On Tue, Feb 07, 2012 at 01:10:42PM -0500, Christoph Hellwig wrote:
> Timestamps on regular files are the last metadata that XFS does not update
> transactionally. Now that we use the delaylog mode exclusively and made
> the log scode scale extremly well there is no need to bypass that code for
> timestamp updates. Logging all updates allows to drop a lot of code, and
> will allow for further performance improvements later on.
> Note that this patch drops optimized handling of fdatasync - it will be
> added back in a separate commit.
Only thing I see here is that we'll now block reads on a frozen
filesystem. That will bring us in line with ext3/4 behaviour, but
that's probably no bad thing from a consistency/user expectation POV.
> Signed-off-by: Christoph Hellwig <hch@xxxxxx>
The code looks ok, but could you elaborate on this:
> --- xfs.orig/fs/xfs/xfs_super.c 2012-02-07 10:01:26.804584821 -0800
> +++ xfs/fs/xfs/xfs_super.c 2012-02-07 10:01:29.214584865 -0800
> @@ -868,91 +868,58 @@ xfs_fs_inode_init_once(
> - * Dirty the XFS inode when mark_inode_dirty_sync() is called so that
> - * we catch unlogged VFS level updates to the inode.
> + * This is called by the VFS when dirtying inode metadata. This can happen
> + * for a few reasons, but we only care about timestamp updates, given that
> + * we handled the rest ourselves. In theory no other calls should happen,
> + * but for example generic_write_end() keeps dirtying the inode after
> + * updating i_size. Thus we check that the flags are exactly I_DIRTY_SYNC,
> + * and skip this call otherwise.
> - * We need the barrier() to maintain correct ordering between unlogged
> - * updates and the transaction commit code that clears the i_update_core
> - * field. This requires all updates to be completed before marking the
> - * inode dirty.
> + * We'll hopefull get a different method just for updating timestamps soon,
> + * at which point this hack can go away, and maybe we'll also get real
> + * error handling here.
Are you looking at adding specific superblock operation for updating
timestamps on an inode? Or something else?

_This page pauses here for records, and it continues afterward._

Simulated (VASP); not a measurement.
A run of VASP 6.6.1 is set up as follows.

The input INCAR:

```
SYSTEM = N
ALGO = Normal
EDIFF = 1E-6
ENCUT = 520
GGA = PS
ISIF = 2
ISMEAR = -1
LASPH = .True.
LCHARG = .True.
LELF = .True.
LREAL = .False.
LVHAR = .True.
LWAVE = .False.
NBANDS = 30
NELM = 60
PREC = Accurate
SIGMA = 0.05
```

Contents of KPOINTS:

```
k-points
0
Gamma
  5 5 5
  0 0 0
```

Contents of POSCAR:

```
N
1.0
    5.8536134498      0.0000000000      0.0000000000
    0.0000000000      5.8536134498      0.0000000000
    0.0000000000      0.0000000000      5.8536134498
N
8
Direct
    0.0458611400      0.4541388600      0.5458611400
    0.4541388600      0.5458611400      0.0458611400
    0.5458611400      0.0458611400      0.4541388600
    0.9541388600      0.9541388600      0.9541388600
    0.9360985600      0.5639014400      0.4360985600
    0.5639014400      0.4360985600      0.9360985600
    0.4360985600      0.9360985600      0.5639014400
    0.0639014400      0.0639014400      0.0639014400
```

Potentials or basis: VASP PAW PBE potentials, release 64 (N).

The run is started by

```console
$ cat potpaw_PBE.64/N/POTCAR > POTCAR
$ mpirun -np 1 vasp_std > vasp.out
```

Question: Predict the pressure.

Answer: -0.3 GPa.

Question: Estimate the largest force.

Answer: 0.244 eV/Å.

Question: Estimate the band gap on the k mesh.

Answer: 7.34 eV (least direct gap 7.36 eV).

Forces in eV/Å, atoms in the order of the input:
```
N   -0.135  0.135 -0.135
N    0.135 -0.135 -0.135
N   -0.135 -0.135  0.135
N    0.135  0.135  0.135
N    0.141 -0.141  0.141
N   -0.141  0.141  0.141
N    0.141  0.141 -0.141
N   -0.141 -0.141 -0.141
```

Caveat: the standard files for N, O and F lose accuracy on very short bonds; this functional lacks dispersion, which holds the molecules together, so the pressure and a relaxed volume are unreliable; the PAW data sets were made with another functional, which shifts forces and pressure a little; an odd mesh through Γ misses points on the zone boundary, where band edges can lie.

As to fdatasync optimisations, we could just add a new (flags) field
to the inode log item (i.e. separate to the format flags) that is
set here if and only if the inode has not already had it's core
logged and is in the CIL. If subsequent transactions that log the
core clear that flag, then we have a flag that would only be set if
timestamps have been logged by themselves. That would give
xfs_file_fsync some method of determining whether fdatasync
should force the log or not....
> @@ -1471,7 +1438,6 @@ static const struct super_operations xfs
> .alloc_inode = xfs_fs_alloc_inode,
> .destroy_inode = xfs_fs_destroy_inode,
> .dirty_inode = xfs_fs_dirty_inode,
> - .write_inode = xfs_fs_write_inode,
> .evict_inode = xfs_fs_evict_inode,
> .put_super = xfs_fs_put_super,
> .sync_fs = xfs_fs_sync_fs,
Oh, how I like that. ;)